Both Bartlett and Horseshoe are on the Verde River, which runs for about 195 miles. There are another four reservoirs, including the huge Roosevelt Lake on the Salt River system. Roosevelt holds more water than the other five lakes combined.

The four lakes on the Salt River are much fuller than the two on the smaller Verde River system. In fact, Horse Mesa, Mormon Flat and Stewart Mountain are all listed at more that 90 percent of capacity while Roosevelt is at 67 percent.

According to Salt River Project's Daily Water Report for Wednesday, the total reservoir system is at 66 percent of capacity. A year ago it was at 87 percent.
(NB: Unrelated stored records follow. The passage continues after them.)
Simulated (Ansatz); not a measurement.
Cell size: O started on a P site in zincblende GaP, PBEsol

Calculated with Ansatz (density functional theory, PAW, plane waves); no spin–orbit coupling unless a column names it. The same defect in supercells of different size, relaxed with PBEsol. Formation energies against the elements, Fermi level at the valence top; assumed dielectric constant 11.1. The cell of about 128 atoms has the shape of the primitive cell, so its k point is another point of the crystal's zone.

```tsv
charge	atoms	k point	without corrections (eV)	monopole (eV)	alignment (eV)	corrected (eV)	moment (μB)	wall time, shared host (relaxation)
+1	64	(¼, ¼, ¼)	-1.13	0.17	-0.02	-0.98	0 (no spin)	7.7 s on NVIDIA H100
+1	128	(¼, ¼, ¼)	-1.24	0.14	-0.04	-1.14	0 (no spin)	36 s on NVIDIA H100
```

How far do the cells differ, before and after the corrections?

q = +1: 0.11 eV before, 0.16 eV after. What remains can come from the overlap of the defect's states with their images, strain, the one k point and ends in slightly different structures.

Because the Verde River lakes are smaller, they empty faster that the Salt River reservoirs. By the same token, they also fill faster.

Those who use Bartlett Lake for recreation are concerned at about the water level. It's so low that both ramps are closed and only small fishing boats can go out.

According to Scott Harelson of SRP, which manages the reservoirs on the Salt and Verde rivers, Bartlett Lake is normally low this time of year. Last year, we had a dry winter, which means this winter would have had to been above average in terms of rain and snow just to break even. So far, that's not happening.

"We're in the middle of La Nina, which is typically a dry time for this part of the Southwest," he explained to Bruce Haffner, who flew over the Bartlett Lake in the Fort McDowell Casino News Chopper.

Because Bartlett and Horseshoe lakes are relatively small, they tend to fill relatively quickly. A solid storm that brings rain to the Valley and sparks runoff from the high country could fill them in as little as a couple of days. The storm systems we need for that, however, aren't in the forecast.

Harelson said there's not much SRP can do. It's really up to the Mother Nature.

"The hope I would give to people is the same hope we have -- that Mother Nature provides us with runoff this runoff season," Harelson said. "It's been very dry, as you know. It was dry last year and that's had an impact on water levels this year at Bartlett.

"It's not unusual for Bartlett to be low at this time of year," he continued.

While we saw some good rain and snow in December, but it's been dry since. 3TV Meteorologist April Warnecke said the Valley is about 1.25 inches behind on rainfall this year -- already.

Harelson said SRP is hoping for some good snowfall before winter comes to a close. The more snowpack we have, the more runoff we'll get.

Harelson said that while he doesn't have official projections yet, the snowpack we have now probably won't provide enough runoff to bring Bartlett Lake up to 100 percent capacity.

Still, he's hopeful that it will fill enough to accommodate some events that are scheduled for mid-May.

While recreational activities are a great byproduct of the reservoir system -- and Bartlett Lake, which is about 48 miles from downtown Phoenix, is a popular recreation site -- the primary purpose of the reservoirs is to store water for the Phoenix metropolitan area -- a total of 10 cities, including Gilbert, Chandler, Scottsdale, Mesa, Tempe, Peoria, Avondale, Phoenix, Glendale and Tolleson.

"For operational flexibility, we provide the cities' water supply generally from the Verde River at this point and then when we start to get runoff, which we hope we get in the winter and spring time, Bartlett refills, and Horseshoe, as well," Harelson explained.

The runoff season typically goes through March, so the water levels at Bartlett and Horseshoe lakes should slowly rise as the snow starts melting. Everything depends on that runoff.

"Full reservoirs are good news for water users," Harelson said. "We're crossing our fingers."